Lot 9
  • 9

Jacques Lipchitz

300,000 - 400,000 GBP
bidding is closed


  • Jacques Lipchitz
  • inscribed J. Lipchitz, marked with the artist's thumbprint, numbered 3/7 and stamped with the foundry mark Modern Art Fdry L.I.N.Y.
  • bronze
  • height: 72.4cm.
  • 28 1/2 in.


Marlborough Gallery, New York
Acquired from the above by the present owner circa 1970


Alan G. Wilkinson, Jacques Lipchitz. A Life in Sculpture (exhibition catalogue), Art Gallery of Ontario, Toronto, 1990-91, no. 29, illustration of another cast p. 88
Jacques Lipchitz: From Sketch to Sculpture (exhibition catalogue), Tel Aviv Museum of Art, Tel Aviv, 1991-92, no. 6, colour illustration of the plaster p. 27 & illustration of the plaster  p. 162
Alan G. Wilkinson, The Sculpture of Jacques Lipchitz: A Catalogue Raisonné. Volume One: The Paris Years, 1910-1940, London, 1996, no. 87, illustration of another cast p. 51

Catalogue Note

Conceived ten years after Lipchitz's arrival in Paris, Arlequin avec clarinette exemplifies his exploration of Cubism in a three-dimensional medium. During his early years in Paris, the artist met many of the leading figures of the Parisian avant-garde, who introduced him to new artistic tendencies. Lipchitz was particularly influenced by the art of Picasso, Braque and Gris, which is reflected in both the style and subject-matter of the present work. Themes and characters from commedia dell'arte had become a popular theme in the early twentieth century, particularly in the work of Picasso and Gris, as Lipchitz himself described: 'We may have been attracted to them originally because of their gay traditional costumes, involving many different colored areas' (J. Lipchitz, My Life in Sculpture, New York, 1972, p. 58).

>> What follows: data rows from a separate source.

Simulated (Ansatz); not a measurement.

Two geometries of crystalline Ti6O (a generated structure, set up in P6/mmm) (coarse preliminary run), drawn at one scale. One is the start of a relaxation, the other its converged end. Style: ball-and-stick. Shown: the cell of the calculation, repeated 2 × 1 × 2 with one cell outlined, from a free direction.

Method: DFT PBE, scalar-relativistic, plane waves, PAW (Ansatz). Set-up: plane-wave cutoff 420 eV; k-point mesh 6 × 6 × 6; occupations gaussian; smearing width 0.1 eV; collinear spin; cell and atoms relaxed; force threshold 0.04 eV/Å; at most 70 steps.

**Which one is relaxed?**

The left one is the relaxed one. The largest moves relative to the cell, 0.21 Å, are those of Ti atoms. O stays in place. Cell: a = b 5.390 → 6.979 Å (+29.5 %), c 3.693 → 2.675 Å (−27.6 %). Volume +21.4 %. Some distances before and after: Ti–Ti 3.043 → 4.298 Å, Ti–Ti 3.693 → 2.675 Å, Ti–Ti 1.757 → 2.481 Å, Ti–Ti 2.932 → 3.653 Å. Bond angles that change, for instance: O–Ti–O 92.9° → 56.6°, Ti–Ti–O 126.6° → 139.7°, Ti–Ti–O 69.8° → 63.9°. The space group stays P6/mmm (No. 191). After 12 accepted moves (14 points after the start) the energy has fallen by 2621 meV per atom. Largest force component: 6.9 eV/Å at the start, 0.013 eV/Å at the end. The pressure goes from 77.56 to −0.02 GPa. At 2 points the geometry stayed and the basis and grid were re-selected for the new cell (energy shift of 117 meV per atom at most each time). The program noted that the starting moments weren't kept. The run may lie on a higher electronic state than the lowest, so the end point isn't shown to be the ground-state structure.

Alan G. Wilkinson wrote about the present work: 'In 1919 Lipchitz abandoned relief sculpture and returned to fully three-dimensional work. The charming series of harlequins and Pierrots playing the clarinet or the accordion reflected his interest in eighteenth-century painting, and particularly the work of Watteau: "The Pierrots and harlequins were part of our general vocabulary, characters taken from the commedia dell'arte, particularly popular in the eighteenth century... Generally, this was a transitional period in which I was playing variations on a number of familiar themes, more or less conscious that I needed to find a new direction, a new stimulus"'  (A. G. Wilkinson, op. cit., 1990-91, p. 88).